Corporation tax receipts dropped slightly in May according to the latest exchequer returns, underlining the volatile nature of this source of revenue.

A total of €2.7 billion in tax was collected from businesses during the month, down €200m or 6.2% on the same month last year as higher repayments and lower profitability impacted returns.

However, corporation tax receipts are still €1.1 billion or 20.7% ahead of where they were at this point last year, reaching €6.3 billion.

Overall, the exchequer took in €33.1 billion in the first five months of the year, an increase of €3.1 billion or 10.2% on the same period in 2022.

€9 billion in tax was received in May itself, up just 1% on the same month a year ago.
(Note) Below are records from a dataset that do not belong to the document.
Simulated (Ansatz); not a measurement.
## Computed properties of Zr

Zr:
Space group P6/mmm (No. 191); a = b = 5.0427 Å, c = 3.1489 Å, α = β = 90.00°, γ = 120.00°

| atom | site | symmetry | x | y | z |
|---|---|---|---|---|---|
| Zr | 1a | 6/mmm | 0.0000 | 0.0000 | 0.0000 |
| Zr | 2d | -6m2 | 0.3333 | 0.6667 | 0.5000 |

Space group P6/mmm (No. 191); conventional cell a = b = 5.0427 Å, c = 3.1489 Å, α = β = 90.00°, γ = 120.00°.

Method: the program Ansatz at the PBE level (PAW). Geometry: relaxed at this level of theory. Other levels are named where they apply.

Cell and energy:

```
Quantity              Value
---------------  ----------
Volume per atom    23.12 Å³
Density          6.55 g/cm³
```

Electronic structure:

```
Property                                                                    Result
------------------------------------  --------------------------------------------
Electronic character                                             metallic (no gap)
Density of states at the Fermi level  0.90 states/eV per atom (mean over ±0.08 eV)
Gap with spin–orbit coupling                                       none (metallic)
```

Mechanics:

At the end of May the exchequer had a deficit of €600m, compared to a surplus of €1.4 billion at the same point last year.

The Department of Finance said the difference was driven by the transfer of €4 billion to the National Reserve Fund (NRF) in February.

But when the figures are looked at on a 12-month rolling basis, the exchequer had a surplus of €3 billion at the end of last month.

However, this total falls to an underlying deficit of €4 billion on a 12-month rolling basis, when transfers to the NRF, proceeds from the disposal of bank equity and excess corporation tax receipts are taken into account.

Income tax revenue was up 9.4% or €200m on May of 2022, and by the same percentage for the year to date as a whole.

May is a VAT due month and receipts to the end of the month were up almost 12% compared to the same period last year, although growth did slow.

Excise receipts were up 4.5% on the month, but on a cumulative basis are broadly flat compared to the first five months of 2022.

A trend of relative weakness in stamp duty continued, with these receipts down €30m on May last year.

By the end of May a total of €42.5 billion had been spent by the Government, with gross voted expenditure of €33.8 billion, 6.3% ahead of the same period last year.

Minister for Finance Michael McGrath said the Exchequer returns remain robust but the decline in corporation tax receipts highlights underlying vulnerabilities.

"Today's Exchequer returns present a mixed picture of our public finances. Income tax receipts remain encouraging, reflecting an economy where the unemployment rate is now at its lowest level on record, but growth in VAT receipts slowed compared to previous months. While still elevated, corporation tax receipts in the month fell on an annual basis."

The minister said this is a volatile and potentially unreliable revenue stream. "This decline highlights that, while headline figures may appear positive, there are real underlying vulnerabilities in our public finances."

He said the Government is taking action to address the risks around corporation tax, transferring €6 billion in windfall receipts to the National Reserve Fund to reinforce fiscal buffers.

Minister for Public Expenditure, Paschal Donohoe said today's figures show an increase in public expenditure of €2 billion in comparison to the same period last year, with a total spend of almost €34 billion.

"This level of investment demonstrates the Government’s continued commitment to improving public services as we support our growing population. In particular, these figures reflect the progress in enhancing our infrastructure as part of the National Development Plan."

Peter Vale, Tax Partner at Grant Thornton Ireland, while overall May was another strong month for the Exchequer, there were some signs of a slowdown in key tax heads.

"On a positive note, income tax receipts are running at 9.4% ahead of the same period in 2022. Concerns about the delayed impact of technology sector job losses seem to have diminished, as the robust labour market continues to drive tax figures forward.

"While VAT figures year to date are running 11.7% ahead of last year, the month of May saw receipts a much smaller 2.7% ahead of May 2022. This would suggest some slowdown in consumer spending and also likely reflect the adverse impact of higher interest rates on discretionary spending power. The Department also notes that timing issues may play a part in the weaker numbers.

Mr Vale said it was a similar situation with corporation tax receipts, over 20% ahead year to date but relatively weak receipts in May. "This again points to the volatility in corporation tax receipts and will place even more focus on the critical month of June. Positive June returns would suggest full year corporation tax figures will be strong. However any weakness in June may indicate lower than expected full year figures."